Gravity is the phenomenon by which mass and energy determine the curvature of [spacetime](./spacetime.md), and curved spacetime determines the motion of matter.

Gravity is the phenomenon by which mass and energy determine the curvature of spacetime, and curved spacetime determines the motion of matter.

Newton (1687) described gravity as a force between masses: proportional to the product of the masses, inversely proportional to the square of the distance. This predicts planetary orbits, tides, and projectile trajectories with extraordinary accuracy, and remains adequate for most terrestrial and solar-system calculations.

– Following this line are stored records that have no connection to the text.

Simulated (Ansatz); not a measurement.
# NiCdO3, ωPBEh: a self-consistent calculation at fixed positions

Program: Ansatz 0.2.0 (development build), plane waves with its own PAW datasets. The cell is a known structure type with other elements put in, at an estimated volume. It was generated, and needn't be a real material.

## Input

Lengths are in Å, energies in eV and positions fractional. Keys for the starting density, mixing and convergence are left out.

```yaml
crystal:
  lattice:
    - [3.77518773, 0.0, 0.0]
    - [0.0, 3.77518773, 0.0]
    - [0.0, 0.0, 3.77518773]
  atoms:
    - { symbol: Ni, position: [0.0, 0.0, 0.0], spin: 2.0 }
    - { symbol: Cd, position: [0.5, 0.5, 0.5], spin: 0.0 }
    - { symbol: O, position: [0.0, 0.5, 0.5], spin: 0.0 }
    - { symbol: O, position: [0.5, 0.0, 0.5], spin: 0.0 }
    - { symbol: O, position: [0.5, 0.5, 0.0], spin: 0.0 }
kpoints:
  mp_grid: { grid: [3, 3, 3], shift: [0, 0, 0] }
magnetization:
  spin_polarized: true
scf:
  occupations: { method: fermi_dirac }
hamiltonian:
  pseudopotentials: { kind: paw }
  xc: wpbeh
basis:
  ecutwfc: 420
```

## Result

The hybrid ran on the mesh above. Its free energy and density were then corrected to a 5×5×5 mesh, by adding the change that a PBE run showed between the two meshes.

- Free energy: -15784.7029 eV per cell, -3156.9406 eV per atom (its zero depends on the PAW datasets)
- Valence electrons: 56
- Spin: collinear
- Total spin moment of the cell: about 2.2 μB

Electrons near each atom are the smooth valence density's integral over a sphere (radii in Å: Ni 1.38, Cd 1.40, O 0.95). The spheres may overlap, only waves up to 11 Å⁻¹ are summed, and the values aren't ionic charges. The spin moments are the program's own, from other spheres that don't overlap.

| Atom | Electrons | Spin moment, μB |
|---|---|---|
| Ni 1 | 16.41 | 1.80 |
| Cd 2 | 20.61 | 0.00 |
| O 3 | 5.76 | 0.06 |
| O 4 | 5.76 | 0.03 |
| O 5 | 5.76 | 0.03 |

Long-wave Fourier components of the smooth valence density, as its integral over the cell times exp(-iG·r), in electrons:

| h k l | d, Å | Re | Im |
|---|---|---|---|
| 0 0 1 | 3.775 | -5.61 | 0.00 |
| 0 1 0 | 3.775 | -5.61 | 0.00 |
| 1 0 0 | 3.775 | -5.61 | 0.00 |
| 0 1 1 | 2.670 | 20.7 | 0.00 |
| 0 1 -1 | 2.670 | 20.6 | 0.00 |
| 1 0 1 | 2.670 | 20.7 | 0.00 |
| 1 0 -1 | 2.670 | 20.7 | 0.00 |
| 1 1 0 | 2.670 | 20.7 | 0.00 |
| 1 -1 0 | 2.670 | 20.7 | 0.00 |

Einstein (1915) replaced Newton’s force with geometry. In general relativity, there is no gravitational force. Objects in free fall follow the straightest possible paths – geodesics – through curved spacetime. What we perceive as gravitational attraction is the convergence of geodesics near massive bodies. Mass tells spacetime how to curve; curved spacetime tells matter how to move.

Gravity is the dominant force at cosmological scales. Electromagnetism is stronger but cancels out in bulk matter (positive and negative charges balance). The strong and weak nuclear forces have extremely short ranges. Gravity alone shapes the large-scale structure of the universe: the formation of stars, galaxies, galaxy clusters, and the cosmic web.